Though she studied education at the Nnamdi Azikiwe University in Awka, Nigeria, Chiamonwu began drawing a few years back out of pure fascination with art. The young artist—she was born in 1995—has spent countless hours teaching herself how to create photorealistic art and perfecting her impressive technique. Though at first she worked mostly with graphite and charcoal, as in Onyinye 2 (2018), depicting a rock and a shell, Chiamonwu has gradually incorporated new mediums to her work, including sepia pigments, pastels, coffee stains, and acrylic paints. Still, the artist said she feels a special affinity with charcoal, which she still uses alongside her newly adopted mediums. “Charcoal is a medium that understands me,” she added.

Photorealistic charcoal drawing of a rock and a shell.

Ifeyinwa Joy Chiamonwu, Onyinye 2, 2018.

No matter the medium, Chiamonwu portrays hairs, wrinkles, pores, and facial expressions with exacting precision. “It’s hyperrealism,” she said. “I draw [these pieces] to look real. It takes a lot of time because you have to get the details, the pimples, the pores, the reflection, the skin —everything. You have to pay attention to detail, and [that] takes time.”

One of the pieces that took her the most time to complete is Lost Page (2018), which shows a woman, modeled after Chiamonwu’s mother, in the midst of laboriously weaving a large, highly detailed basket. The drawing took her about five weeks to complete: she spent three weeks alone carefully rendering the enormous basket, which appears on the cusp of completion.

Chiamonwu’s portraits always include red beads, snail shells, and cowries, which adorn her subject’s necks, wrists, earlobes, and heads. The artist adds these bodily decorations as a way to honor her Igbo heritage. “They show the identity of where I come from, the story that I want to speak about, and of the people [I’m drawing],” she said. “Beads and cowries are commonly used for beautification,” while snail shells are used for ritual and protection.

“Back in the day, in Africa, we practiced Juju, we practiced black magic,” she said. “If you felt that you weren’t safe, that you needed protection, success, a child, or just wanted to know spiritual things, you could go and meet a shaman who would bless the shells [you brought]. So whenever you see the snail shell in my drawings, it’s an indication of tradition and rituals.”

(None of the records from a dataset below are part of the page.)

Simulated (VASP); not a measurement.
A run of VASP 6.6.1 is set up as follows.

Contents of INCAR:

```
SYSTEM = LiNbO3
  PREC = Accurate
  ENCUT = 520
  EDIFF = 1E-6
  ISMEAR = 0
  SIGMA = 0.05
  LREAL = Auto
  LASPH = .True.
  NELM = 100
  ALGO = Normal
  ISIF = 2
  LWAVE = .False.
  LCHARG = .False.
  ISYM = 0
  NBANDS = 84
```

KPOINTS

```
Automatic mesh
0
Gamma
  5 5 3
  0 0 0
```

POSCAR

Though Chiamonwu is no longer teaching in the classroom, she sees her drawings as a valuable opportunity to educate others about her Nigerian heritage. Reflecting on this sustained passion for education that she carries into her work, she said, “I want to educate others on themes of identity, cultural appreciation, love, acceptance, tradition, diversity in culture, Blackness, Black Africa—everything about Africa. These are the themes I’m here to explore, until forever, until I’m gone.”